Press Release Government Health and Social Programs Inequality United States

Honor the 86th Anniversary of Social Security by Redefining the Payroll Cap


August 12, 2021

Contact: Karen Conner, 202-281-4159Mail_Outline

Proposals to redefine the payroll tax cap are assessed in new analysis. 

Washington DC — As Social Security celebrates its 86th anniversary this week it is still standing, but weakened by wage inequality and attempts at privatization. Under the Biden Administration, there is hope of revitalizing the program by modifying the payroll tax cap which is its lifeblood and the object of bitter legislative struggles, past and present.  

A new analysis, Exempting the Rich: Who Pays if We Modify the Social Security Tax Cap, released today by the Center for Economic and Policy Research (CEPR), assesses two proposals to modify the payroll tax. One is endorsed by Biden, the other is a revived bill from Sen. Sanders and Rep. DeFazio. Both aim to stem the regressive nature of the payroll tax cap and not only increase Social Security’s long-term viability, but expand benefits and claw back previous cuts.

The report’s author, Research Associate Hayley Brown, looks at the number and characteristics of workers that would be directly affected by changes to the payroll tax cap under the two proposals. Currently, 93.5 percent of earners make under $142,800 annually, the maximum earnings subject to the payroll tax.
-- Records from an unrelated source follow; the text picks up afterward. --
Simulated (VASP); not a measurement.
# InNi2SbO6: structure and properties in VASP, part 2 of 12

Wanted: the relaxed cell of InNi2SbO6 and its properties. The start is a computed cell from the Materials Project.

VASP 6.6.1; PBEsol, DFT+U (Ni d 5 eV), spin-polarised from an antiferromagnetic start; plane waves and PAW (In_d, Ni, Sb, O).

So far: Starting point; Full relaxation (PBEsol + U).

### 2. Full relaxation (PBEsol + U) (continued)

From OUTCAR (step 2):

The Biden endorsed proposal would exempt earnings above the set maximum and reinstate the payroll tax for earnings in excess of $400,000. The Sanders and DeFazio proposal is similar, but reinstates the payroll tax for earnings in excess of $250,000. Both proposals leave a relatively small group of workers in limbo, earning above the set maximum, but below the amount that would trigger the reinstatement of the payroll tax.

These modest extensions of the payroll tax would only impact from about 1.2 percent to 2.1 percent of the nation’s earners, but would help revitalize one of the nation’s most popular and effective social programs.

“Modifying or eliminating the cap would blunt the impact of wage inequality on the program’s solvency,” says Brown. “To ensure that this lifeline remains robust, legislators must act swiftly to compel the richest Americans to pay their fair share.”